DFW used to have a USL League One team. North Texas SC, which plays at Choctaw Stadium in Arlington, was a founding member of the league in 2019 and won the inaugural championship that year. But North Texas SC, which is owned by and operates as a reserve team for Major League Soccer's FC Dallas, and several other MLS-affiliated teams in 2021 left USL League One to join MLS Next Pro. The new league, which began play in 2022, acts as a feeder to the MLS, similar to the minor league system in baseball.
The exodus left USL League One highly concentrated in the Southeastern U.S. and without a presence in Texas. The league, which currently has 12 teams, is now embarking on expansion with seven new teams planned for the 2025 season, including Texoma FC. A team in Corpus Christi is scheduled to begin playing in 2026.
USL League One originally considered other areas in DFW. It took a pitch from Watson and Keizer to convince league officials that the Texoma region would be the best fit. Watson said the league wants to put teams in minor metro areas that are "sports deserts." Sherman fit the bill, he said.
"There's not five other teams we're competing with [in Sherman,]" Watson said. "It's an open market where you can come in and you can build community and you can build a brand where you can be successful. If we were sitting in Arlington, we wouldn't be that successful competing with the Cowboys and the Rangers."
The league's expansion happens to coincide with a time when the Texoma region is booming economically and interest in soccer across the U.S. continues to soar.
AT&T Stadium in Arlington will host nine games when the FIFA World Cup comes to the U.S. in 2026, the most of any site. The number of games speaks to how popular soccer has become in North Texas, and the entire DFW metroplex is expected to benefit.

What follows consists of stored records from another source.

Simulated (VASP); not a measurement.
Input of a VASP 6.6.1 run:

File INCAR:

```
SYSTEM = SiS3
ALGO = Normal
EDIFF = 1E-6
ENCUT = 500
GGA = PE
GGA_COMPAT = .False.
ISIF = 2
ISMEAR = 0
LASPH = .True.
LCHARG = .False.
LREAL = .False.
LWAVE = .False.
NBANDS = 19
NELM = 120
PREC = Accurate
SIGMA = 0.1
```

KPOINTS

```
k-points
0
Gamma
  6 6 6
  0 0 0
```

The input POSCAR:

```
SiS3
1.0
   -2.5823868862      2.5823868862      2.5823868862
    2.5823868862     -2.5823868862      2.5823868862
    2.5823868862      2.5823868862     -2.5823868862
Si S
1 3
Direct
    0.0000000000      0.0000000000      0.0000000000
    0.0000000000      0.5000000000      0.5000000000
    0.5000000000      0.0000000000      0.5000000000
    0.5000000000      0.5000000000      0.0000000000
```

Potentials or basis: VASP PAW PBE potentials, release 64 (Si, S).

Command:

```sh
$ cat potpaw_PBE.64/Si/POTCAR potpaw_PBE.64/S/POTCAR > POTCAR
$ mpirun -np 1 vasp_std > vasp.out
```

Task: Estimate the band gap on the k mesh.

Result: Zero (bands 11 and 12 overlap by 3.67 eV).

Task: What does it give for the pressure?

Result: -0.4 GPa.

Sherman's population has grown to almost 50,000 and is projected to double in five years. Keizer said the "catchment area" around Sherman has around 325,000 people and counting.
"Geography is vital, but also timing," Keizer said. "If we had taken on this project five or 10 years ago, the maturity of the league wouldn't be ready, but also the maturity of the exponential growth of the region. ... So, geography, yes. Timing, yes. And then it's a community that's still small enough that we are the first true pro sports franchise that Texoma can call its own. So we feel like those three elements are a massive recipe for success."